Build / Buy / Bake

AI
Strategy
Decision Making

Build, buy or adapt? The decision framework for evaluating every product capability without wasting budget or energy.

Description

The Build / Buy / Bake framework is a decision-making tool that structures the trade-off between three options for developing a product or technical capability: building it in-house (Build), purchasing a market solution (Buy), or adopting and customizing an open-source base or existing standard (Bake). Its purpose: move beyond the instinctive "we build everything ourselves" debate to make an explicit, documented, and defensible choice. Without a shared framework, the build vs. buy decision is made on gut feeling, influenced by the last opinion heard or the budget at hand. The tech team pushes to build for stack control, the CPO wants to buy for speed, and the Bake option (adopting an open-source foundation and "cooking it your way") remains invisible because it is never named. Geoffrey Moore established the foundational principle in Core vs Context: only capabilities that constitute a direct competitive advantage justify a Build investment. Everything else can and should be bought or adapted. Like a chef who does not mill their own flour when their advantage lies in the recipe, the product team must focus its energy where it creates irreplaceable value. Total cost of ownership (TCO) over 3 to 5 years, delivery speed, level of differentiation, and internal maintenance capacity are the four levers that tip the decision. ThoughtWorks formalized this type of framework in its consulting practices: teams that apply it systematically reduce decision debt and concentrate their resources on their core business.

Objectives

  • Identify problems
  • Prioritize work
  • Structure development
  • Ensure strategic alignment
  • Ensure strategic alignment

Used by

  • -Amazon (documented Build decisions on core capabilities like the recommendation engine, Buy on peripheral services)
  • -Netflix (Build on the recommendation algorithm and player, Bake on infrastructure with open-source foundations like Cassandra and Kafka)
  • -Spotify (explicit Build vs Buy decisions on data and monetization publicly documented in their engineering blogs)

Advantages

  • Traceable and defensible decisions. Each choice rests on explicit criteria: no more "we have always done it this way" in front of the board or investors.
  • Focus on the core business. By systematically identifying what truly differentiates, teams stop spending engineering energy on commodities.
  • Reduced decision debt. Build vs buy choices made ad hoc without a framework accumulate into costly architectural inconsistencies. This framework enforces a shared logic.
  • Bake as an underestimated accelerator. Adopting and customizing a mature open-source foundation reduces time to market by 40 to 60% on non-differentiating capabilities, without vendor lock-in.

Limitations

  • Requires an honest TCO analysis. If teams underestimate the maintenance cost of a Build to defend their preferred option, the framework produces bad decisions.
  • Difficult to apply under time pressure. In urgent or fast-pivot mode, this framework slows things down. Reserve it for structural decisions with a minimum 12-month horizon.
  • Biased by team culture. A strong engineering team will tend to overvalue Build. A SaaS-oriented CPO will overweight Buy. Bring in an external third party to challenge scoring on critical decisions.
  • The Bake option requires real open-source expertise. Bake is not free: customizing Keycloak or setting up a Kubernetes cluster demands specific skills.
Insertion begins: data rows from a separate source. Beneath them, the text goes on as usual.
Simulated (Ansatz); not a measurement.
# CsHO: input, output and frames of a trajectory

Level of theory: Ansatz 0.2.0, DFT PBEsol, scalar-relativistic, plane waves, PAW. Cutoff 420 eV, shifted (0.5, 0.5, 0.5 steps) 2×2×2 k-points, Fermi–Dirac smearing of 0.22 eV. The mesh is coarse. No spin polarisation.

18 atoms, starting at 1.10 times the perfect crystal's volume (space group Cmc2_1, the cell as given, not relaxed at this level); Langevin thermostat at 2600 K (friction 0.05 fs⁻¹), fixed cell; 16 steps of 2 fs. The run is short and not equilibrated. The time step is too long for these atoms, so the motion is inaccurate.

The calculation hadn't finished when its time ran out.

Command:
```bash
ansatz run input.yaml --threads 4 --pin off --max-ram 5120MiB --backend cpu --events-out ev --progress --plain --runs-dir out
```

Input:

How to apply Build / Buy / Bake

  1. 1

    Name the capability precisely

    Describe the capability in one sentence: "user authentication," "recommendation engine," "data pipeline." The vaguer the definition, the more the decision will be contested. Output: 1 capability statement validated by the team.

  2. 2

    Assess the differentiating character (Core vs Context)

    Ask the question: if a competitor bought exactly the same solution, would you lose a competitive advantage? If not, the capability is contextual. Only core business capabilities justify a systematic Build. Output: Core or Context classification.

  3. 3

    Calculate the TCO over 3 to 5 years for each option

    Estimate initial costs, maintenance, integrations, upgrades, and opportunity cost (engineering time allocated). A Build underestimated at 6 months can weigh 3 years of hidden costs. Output: comparative TCO table with 3 columns (Build / Buy / Bake).

  4. 4

    Identify available Buy options

    Identify 2 to 4 SaaS solutions or vendors that cover the need. Evaluate: functional coverage, vendor lock-in, API integration, public roadmap. Output: Buy shortlist with scoring.

  5. 5

    Identify available Bake options

    Identify open source foundations, community standards, or configurable platforms that cover 60 to 80% of the need. Evaluate maturity, community, and customization effort. Examples: PostgreSQL, Kubernetes, Keycloak. Output: Bake shortlist with estimated effort.

  6. 6

    Score the three options on 4 criteria

    Rate Build, Buy, and Bake on: competitive differentiation (1-5), time to market (1-5), 3-year TCO (1-5, inverted), internal maintenance capability (1-5). Weight according to the company's context. Output: a 3-row scoring matrix, decision oriented.

  7. 7

    Validate with technical and business stakeholders

    Present the matrix to the CTO, CPO, and impacted teams. The goal is not consensus but transparency of assumptions. Document disagreements and review conditions. Output: formalized decision with assumptions and review conditions.

  8. 8

    Plan implementation and contract exits

    For a Buy or Bake, anticipate exit clauses, data exports, and migration scenarios. For a Build, define validation milestones before scaling the investment. Output: transition plan with milestones and reversibility conditions.